To Build Proficiency: Show Up

In his book Mastery, George Leonard recounts a story about an Aikido class where his Sensei had them repeat a single technique for three hours. George was a fairly senior student at that time who had a solid training ethic. But this particular three hours represented quite a journey for him, and I found it revealing.
George took the first hour of repetition in stride. He enjoyed the opportunity to really dig into the refinement of a technique and delighted in how his discipline as a more senior student gave him a mental and physical endurance that others in the class were struggling with.

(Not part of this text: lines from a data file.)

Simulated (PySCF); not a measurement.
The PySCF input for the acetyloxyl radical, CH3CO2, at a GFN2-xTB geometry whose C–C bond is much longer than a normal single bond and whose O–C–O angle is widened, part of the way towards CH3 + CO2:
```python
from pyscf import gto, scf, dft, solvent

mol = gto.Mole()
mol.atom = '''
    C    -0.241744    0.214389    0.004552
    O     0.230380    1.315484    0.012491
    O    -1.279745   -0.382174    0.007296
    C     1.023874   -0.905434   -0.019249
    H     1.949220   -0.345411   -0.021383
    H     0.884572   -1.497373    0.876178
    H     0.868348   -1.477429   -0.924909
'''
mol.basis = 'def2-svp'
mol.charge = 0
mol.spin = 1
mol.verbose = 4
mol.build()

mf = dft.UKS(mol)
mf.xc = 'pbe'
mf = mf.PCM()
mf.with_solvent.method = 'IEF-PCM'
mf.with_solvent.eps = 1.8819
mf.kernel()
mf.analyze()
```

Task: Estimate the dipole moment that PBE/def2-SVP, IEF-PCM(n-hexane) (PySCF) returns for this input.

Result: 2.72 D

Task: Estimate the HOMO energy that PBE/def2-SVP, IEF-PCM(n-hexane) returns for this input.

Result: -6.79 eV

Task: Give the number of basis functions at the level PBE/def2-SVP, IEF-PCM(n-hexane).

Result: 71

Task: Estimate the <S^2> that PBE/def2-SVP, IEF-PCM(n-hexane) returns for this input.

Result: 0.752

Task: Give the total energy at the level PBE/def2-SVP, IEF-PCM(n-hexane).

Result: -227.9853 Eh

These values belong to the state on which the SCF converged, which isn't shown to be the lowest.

It was the second hour where things started to get taxing. George found himself getting bored, then frustrated, then extremely angry with his teacher. He felt like a prisoner in a task factory that wasn’t revealing anything new. He was highly proficient at the technique, it wasn’t going to get any better, there were better things to spend his time on, and his legs and arms were pointlessly sore. Yet he pushed on, mostly out of pride.
It was the third hour where he really experienced the shift. Somewhere in that space he was forced to let go of the exertion of all the mental and emotional baggage and to just allow himself to sit in the technique. There he started to get what he felt were the biggest payoffs: Insights into the movement, mechanics, flow, and connection that had never been apparent to him before. There was lots more to learn if he just got out of his own way. He had never allowed himself into this space and now, though he had been dragged kicking and screaming by his sensei and pride, he found something transcendent.
This story expressed to me something I discovered in swordplay through being a teacher. Not the insights and learning that come directly from teaching (which there are many) but that I got from the obligation and responsibility of it. Being a teacher and organizer meant that I had to keep showing up each week and each day regardless of how I felt at the time. Even when I was bored and frustrated with my own plateaus, or unconnected with my own learning and pursuit, I still had to come out. I always made sure to not only teach but to practice and do, I was there after all, and I just kept putting the hours in. Sometimes those hours had clear direction and purpose, and sometimes they were just what happened. Yet, it was this persistence that really lead me to proficiency.
When I speak with people who have found places of deeper proficiency and mastery, a common thread among them is often “I just kept showing up.” Yes there is more to it but showing up is at the heart of mastery.
If you’re interested in long-term mastery I recommend you find your reason, and create a structure, that will help you keep showing up, even when it sucks. The payoff on the other side is worthwhile.